Friday the 19th we set off with thunder and lightning on the horizon. Our group decided on this date for an overnight trip back in march. After some bad weather back then we all were praying for better fishing conditions. The seas were high all day due to the numerous boomers just off the coast. We procrastinated as long as we could. We finally shoved off to go check it out. As we approached the pass into the gulf we were delighted to see the storms moving off, and our opportunity was knocking. We made good speed in a good 2 to 3 foot head sea to the bait stop. We worked about thirty minutes collecting feed for our hungry yellow fellows. We were just about to move on to where I believed we had to be for our best shot at getting on them. As I was setting a course I noticed it was storming once again on our parade. We then decided to stay at bait spot which actually turned out to be only place we needed to go. We put out some baits and immediately doubled up. This process repeated itself numerous times as the evening wore on. We finished with 11 yellowfin tuna and took it in early as we watched the weather slowly regress the throughout the night.

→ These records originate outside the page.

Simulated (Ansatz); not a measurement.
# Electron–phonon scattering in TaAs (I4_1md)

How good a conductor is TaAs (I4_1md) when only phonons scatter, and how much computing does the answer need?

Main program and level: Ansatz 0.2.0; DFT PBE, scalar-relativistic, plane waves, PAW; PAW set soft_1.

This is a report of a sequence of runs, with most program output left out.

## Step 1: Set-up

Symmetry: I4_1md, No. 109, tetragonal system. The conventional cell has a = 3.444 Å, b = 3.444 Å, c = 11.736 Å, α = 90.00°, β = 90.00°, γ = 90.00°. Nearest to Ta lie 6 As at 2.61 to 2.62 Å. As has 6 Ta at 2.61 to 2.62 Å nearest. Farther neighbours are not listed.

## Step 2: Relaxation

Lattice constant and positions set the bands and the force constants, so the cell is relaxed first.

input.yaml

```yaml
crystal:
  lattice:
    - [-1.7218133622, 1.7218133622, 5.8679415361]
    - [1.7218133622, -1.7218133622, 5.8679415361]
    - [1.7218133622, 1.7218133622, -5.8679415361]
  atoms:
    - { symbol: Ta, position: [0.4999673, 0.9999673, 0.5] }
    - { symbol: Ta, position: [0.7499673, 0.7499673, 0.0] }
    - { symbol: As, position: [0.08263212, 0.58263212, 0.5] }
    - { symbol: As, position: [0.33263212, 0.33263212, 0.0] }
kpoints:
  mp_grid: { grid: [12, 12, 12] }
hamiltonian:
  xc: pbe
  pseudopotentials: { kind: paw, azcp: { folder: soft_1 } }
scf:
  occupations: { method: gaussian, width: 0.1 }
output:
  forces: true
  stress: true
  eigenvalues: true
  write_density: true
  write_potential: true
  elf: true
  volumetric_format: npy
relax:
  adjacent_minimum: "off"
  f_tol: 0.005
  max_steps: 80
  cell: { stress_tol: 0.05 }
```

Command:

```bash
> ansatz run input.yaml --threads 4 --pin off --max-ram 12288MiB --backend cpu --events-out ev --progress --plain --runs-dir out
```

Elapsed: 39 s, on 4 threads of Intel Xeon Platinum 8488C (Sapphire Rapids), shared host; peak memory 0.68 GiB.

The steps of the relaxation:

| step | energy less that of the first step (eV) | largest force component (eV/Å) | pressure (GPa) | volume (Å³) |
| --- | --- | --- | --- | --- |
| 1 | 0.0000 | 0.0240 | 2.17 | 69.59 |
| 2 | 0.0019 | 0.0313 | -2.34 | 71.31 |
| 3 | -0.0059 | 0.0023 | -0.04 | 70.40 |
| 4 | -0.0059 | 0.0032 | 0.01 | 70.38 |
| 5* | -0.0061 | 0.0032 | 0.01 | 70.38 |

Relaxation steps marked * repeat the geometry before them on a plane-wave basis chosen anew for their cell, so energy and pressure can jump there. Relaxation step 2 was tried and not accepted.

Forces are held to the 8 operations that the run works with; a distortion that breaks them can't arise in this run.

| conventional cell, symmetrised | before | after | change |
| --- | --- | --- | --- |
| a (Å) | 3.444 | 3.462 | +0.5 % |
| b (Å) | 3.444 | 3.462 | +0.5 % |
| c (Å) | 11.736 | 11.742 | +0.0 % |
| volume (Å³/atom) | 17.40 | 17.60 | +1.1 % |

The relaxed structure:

On Friday after a long week of family commitments I finally made it out. Started early as usual. Being a Friday during the summer it was a must. Our bait came relatively easy, then we took off south only to find six boats already fishing where we expected success. We followed another captain to the spot, all the while thinking how the cat could have escaped the bag. Anyway, we figured we would stick it out knowing the fish were there. Obviously we weren’t the only ones that believed them to be there as well. We seen plenty fish skyrocketing and continuously crashing on something we didn’t have in our live well. We did however present our precious baits to them all day with no luck. All our tricks proved to be no tricks at all. After what seemed like a lifetime waiting for any action, the crew seemed ready for snapper. When everyone else had the same idea after a slow period we found ourselves almost alone. The fish changed their ways and I noticed. We then pulled out the trick bag and made it happen. After four yellowfin we took it north for our snapper. This was a day where patience paid off.
Capt Andy Cook
Took my son, Gray, and three of his friends from Fort Smith, Arkansas, fishing with Capt. Andy for their senior trip. The winds and seas were high and rough, but once again, Capt. Andy came through. He picked the right rig, and we limited out on red snapper in 30 minutes. The boys really enjoyed the experience of being in the Gulf and riding the surf with Capt. Andy. He is an extremely savvy and safe boat captain. We appreciate him starting the day with a prayer and ending the day by cleaning a limit of fish — no matter what the weather does. Gray has had two memorable trips with Capt. Andy. Now his buddies — Mason Fowler, Kolby LaBorn and John Spradlin — will have their own memories of catching fish and living the experience of fishing out of Venice — Sport Fishing Capital of the World!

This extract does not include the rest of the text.